1

I have file file1.txt whose contents are as follows:

Date List
-----------
    Quarter Date
         Year Date
             Month Date

Now I want to read the non space elements from each row of file and to write to a variable. For example for row 2 variable should contain Quarter Year only after removing space.

I tried:

tail -1 file1.txt > variable1

But it doesn't work.

  • awk '{$1=$1}1' – cuonglm Jun 12 '15 at 9:09
7

Using sed:

variable1="$(< inputfile sed -n '3s/ *//p')"
  • variable1="$([...])": runs the command [...] in a subshell and assigns its output to the variable $variable
  • < inputfile: redirects the content of inputfile to sed's stdin
  • -n: suppresses output

sed command breakdown:

  • 3: asserts to perform the following command only on the 3rd line of input
  • s: asserts to perform a substitution
  • /: starts the search pattern
  • *: matches zero or more characters
  • /: stops the search pattern / starts the replacement string
  • /: stops the replacement string (hence actually replacing with nothing) / starts the modifiers
  • p: prints only the lines where the substitution succeeded
  • hat's off great answer – Aman Jun 12 '15 at 9:14
  • @StéphaneChazelas The caret is needed for cases such as the first line of the sample input, where if missing it will drop the first space / sequence of spaces later in the string. – kos Jun 12 '15 at 11:13
  • 1
    No, ` *` matches the empty string, so it will always match at the beginning of the string. – Stéphane Chazelas Jun 12 '15 at 11:16
  • @StéphaneChazelas Nope, I'll take it back, I was thinking about ` +`. You're right, it'll be consumed. – kos Jun 12 '15 at 11:23
5

First read the desired line into a variable (line 3 in the example):

var=$(sed -n '3p' file1.txt)

The sed command prints (p) the 3rd line of the file. The strip the leading spaces using parameter substitution:

echo "${var#"${var%%[![:space:]]*}"}"

The inner substitution means to remove everyting except the leading spaces. The outer substitution remove those spaces at the beginning of the line.

Output is:

Quarter Date
  • wow, interesting use of bash's pattern matching… – Arthur2e5 Jun 12 '15 at 9:31
  • @chaos how to store this result into a variable – Aman Jun 12 '15 at 10:56
  • 1
    @Aman Just var="${var#"${var%%[![:space:]]*}"}" – chaos Jun 12 '15 at 10:57
4

tail -1 file1.txt > variable1 writes to the file variable1.
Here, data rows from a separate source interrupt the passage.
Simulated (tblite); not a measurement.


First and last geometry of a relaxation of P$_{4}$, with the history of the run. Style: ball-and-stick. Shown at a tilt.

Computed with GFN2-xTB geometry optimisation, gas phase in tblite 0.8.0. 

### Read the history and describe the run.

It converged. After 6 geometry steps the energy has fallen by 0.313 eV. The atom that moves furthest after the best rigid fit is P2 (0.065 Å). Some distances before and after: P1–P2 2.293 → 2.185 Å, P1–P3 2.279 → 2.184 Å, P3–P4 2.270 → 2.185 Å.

Use command substitution (bash.info 3.5.4, POSIX sh) instead:

variable1="$(tail -1 file1.txt)"

Btw my version of tail from GNU in cygwin doesn't have the -1 option. Instead, I use sed:

# EREGEX: Replace all whitespace at beginning of line
# NOTE: BSD sed uses a different flag to enable EREGEX, -E.
# EDIT: Dropped -r. \s is already included in BRE.
#       Thanks to kos for pointing that out.
# EDIT: Use POSIX [:space:] instead of Perl \s.
variable1="$(sed -e 's/^[[:space:]]*//g' < file1.txt)"

Combined with line selection:

# EDIT: limit the [s]ubstitude operation to the 4th line only, and
#       [p]rint directly from s.
variable1="$(sed -ne '4s/^[[:space:]]*//p' < file1.txt)"
  • The -r option is only available on GNU sed (as far as I know) and anyway you're not using it, so I think it's safe to drop, along with the -e option which is redundant. In any case the last command doesn't work. – kos Jun 12 '15 at 9:31
  • @kos The -e option is just a matter of sed style. In the second code block, I have already mentioned that in BSD sed there is another flag for ERE. – Arthur2e5 Jun 12 '15 at 9:40
  • Yes, what I meant is that by dropping it it'd have matched a wider number of standards right away. Also the g modifier would be safe to be dropped – kos Jun 12 '15 at 10:03
  • \s is a (recent) GNUism. It won't work elsewhere. The standard equivalent is [[:space:]]. Note that you don't have to keep the history of your answer in. It's OK to change your answer without keeping trace of the older versions. – Stéphane Chazelas Jun 12 '15 at 11:02
3

With ksh/zsh/bash:

IFS=' ' read -r variable < <(tail -n 1 file)

read strips leading and trailing space characters if space is found in IFS (which it is by default along with tab and newline).

You can also do:

while IFS=' ' read -r variable <&3; do
  something with "$variable"
done 3< file

To process the file line by line (though that's not usually the way to go in shells) with $variable holding the current line's content with leading and trailing space characters removed.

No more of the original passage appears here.